It's easy to pick up bad habits and hard to create good ones. Writing down what's working for me helps me maintain any good habits I've worked hard to develop. Here's an unordered list of 10 things that have helped me increase speed and maintain a respectable level of quality in the product I'm currently developing.

Keep commits small enough that you wonder if you're taking this "keep commits small" thing a little too far. You just never know when you have to revert a particular change and there's a sense of bliss knowing where you introduced a bug six days ago and only reverting that commit without going through the savagery of merge conflicts. My rule of thumb: compiling software should be commitable.

Live Kent Beck's holy words of wisdom: "for each desired change, make the change easy (warning: this may be hard), then make the easy change". Aim for at least half of all commits to be refactorings. Continuous refactoring is thinking of changes I can make in under 10 minutes that improve something. Doing this pays off whenever a bigger requirement comes in and you find yourself making a small change to satisfy it only because of those smaller improvements. Big refactorings are a bad idea.

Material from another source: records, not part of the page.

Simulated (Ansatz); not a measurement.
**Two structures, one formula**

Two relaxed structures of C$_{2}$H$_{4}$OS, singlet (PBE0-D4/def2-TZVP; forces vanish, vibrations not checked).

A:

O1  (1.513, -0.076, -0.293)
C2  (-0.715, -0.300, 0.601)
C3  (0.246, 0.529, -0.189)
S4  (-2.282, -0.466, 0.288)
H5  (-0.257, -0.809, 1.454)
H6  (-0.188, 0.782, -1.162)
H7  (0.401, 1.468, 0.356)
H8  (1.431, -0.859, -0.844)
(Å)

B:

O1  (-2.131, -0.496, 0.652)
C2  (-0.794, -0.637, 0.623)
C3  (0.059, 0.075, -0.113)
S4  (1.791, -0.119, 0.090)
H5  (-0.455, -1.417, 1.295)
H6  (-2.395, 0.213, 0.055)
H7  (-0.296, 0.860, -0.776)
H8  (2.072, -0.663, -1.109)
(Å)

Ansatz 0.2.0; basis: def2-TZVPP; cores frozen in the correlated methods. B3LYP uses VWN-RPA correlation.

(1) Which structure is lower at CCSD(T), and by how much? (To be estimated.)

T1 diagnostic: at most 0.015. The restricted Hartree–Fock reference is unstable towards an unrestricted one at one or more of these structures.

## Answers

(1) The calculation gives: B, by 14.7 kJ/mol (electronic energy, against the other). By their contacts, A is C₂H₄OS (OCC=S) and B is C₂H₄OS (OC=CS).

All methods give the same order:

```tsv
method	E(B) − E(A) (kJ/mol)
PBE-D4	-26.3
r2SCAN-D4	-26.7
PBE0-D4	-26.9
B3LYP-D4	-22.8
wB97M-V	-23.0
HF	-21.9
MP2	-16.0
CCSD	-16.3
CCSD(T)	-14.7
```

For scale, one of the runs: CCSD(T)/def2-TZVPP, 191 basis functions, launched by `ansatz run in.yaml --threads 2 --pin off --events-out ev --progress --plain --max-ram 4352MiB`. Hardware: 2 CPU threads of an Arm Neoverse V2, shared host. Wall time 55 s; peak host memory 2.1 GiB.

All code is a liability. Undeployed code is the grim reaper of liabilities. I need to know if it works or at least doesn't break anything. Tests give you confidence, production gives you approval. The hosting costs might rack up a little with so many deploys but it's a small price to pay for knowing the last thing you did was a true sign of progression. Working software is the primary measure of progress, says one of the agile principles. Working and progress are doing a lot of heavy lifting in that sentence, so I've defined them for myself. Working is something being working enough to be deployed, and if it's code that's contributing to a capability, that's progress.